Jesse Mulligan: I want to be like Jon Stewart

By Scott Kara

As the designated punchline-provider on Seven Sharp, Jesse Mulligan is already getting heckled before he's even begun. Bring it on, he tells Scott Kara

Jesse Mulligan. Photo / Supplied
Jesse Mulligan. Photo / Supplied

Jesse Mulligan quite likes reading what the nay-sayers have to say about his new show Seven Sharp. Not that it's even started yet, but still, people like to vent their opinions and so far there have been predictions it will be "infotainment, rather than real news" or "vacuous filler fronted by so-called celebrities".

But that sort of pre-emptive feedback makes the comedian, writer, radio broadcaster and TVNZ's latest news clown chuckle because, after years of standing up in front of people trying to make them laugh, he's used to being heckled and hated.

"They do say you shouldn't read comments online or look up your name on Twitter, but I feel reasonably bulletproof about it. I've done horrible gigs as a comedian where everyone in the room hates you, so actually seeing what some kid with 14 [Twitter] followers thinks of your new show doesn't really have that much effect on you," he smiles over a coffee at a cafe near his new workplace.

For the record, Mulligan has about 5770 Twitter followers.

After being a series regular on TV3's comedy panel shows 7 Days and Would I Lie To You?, he describes the change of networks as "momentous" and is chuffed about getting the role as resident jester on Seven Sharp.

"This sort of opportunity comes up once in a lifetime," he says of the prime-time slot and demanding daily turnaround of the show.
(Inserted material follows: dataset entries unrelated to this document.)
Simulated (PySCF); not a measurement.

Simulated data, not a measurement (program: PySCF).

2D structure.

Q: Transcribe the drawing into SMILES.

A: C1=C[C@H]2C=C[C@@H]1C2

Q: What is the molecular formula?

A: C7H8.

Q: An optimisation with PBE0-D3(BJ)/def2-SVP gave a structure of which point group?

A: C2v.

The 37-year-old ponders how getting the job makes worthwhile the tireless trips he used to do from his home town of Hamilton to Auckland in his mum's car every week in the mid-90s for a 10-minute stand-up slot at an Irish pub.

"When you start out in comedy you agonise over every word, but all that practice makes you much more intuitive."

It's not that Mulligan is naturally funny, like some of his 7 Days contemporaries, such as team captain Paul Ego and host Jeremy Corbett, but he is quick, clever and, when the time is right, cutting. And it's telling that his more considered comedy approach, which came through in his 2010 comedy festival show Middle Class about being a new dad, made him more of a natural choice for Seven Sharp than his other 7 Days team-mates.

"I'm probably a wordy guy," he says, which is why many of his favourite comedians are the highly verbal likes of Jerry Seinfeld and Woody Allen, and he's also a fan of fearsome British restaurant critic A. A. Gill.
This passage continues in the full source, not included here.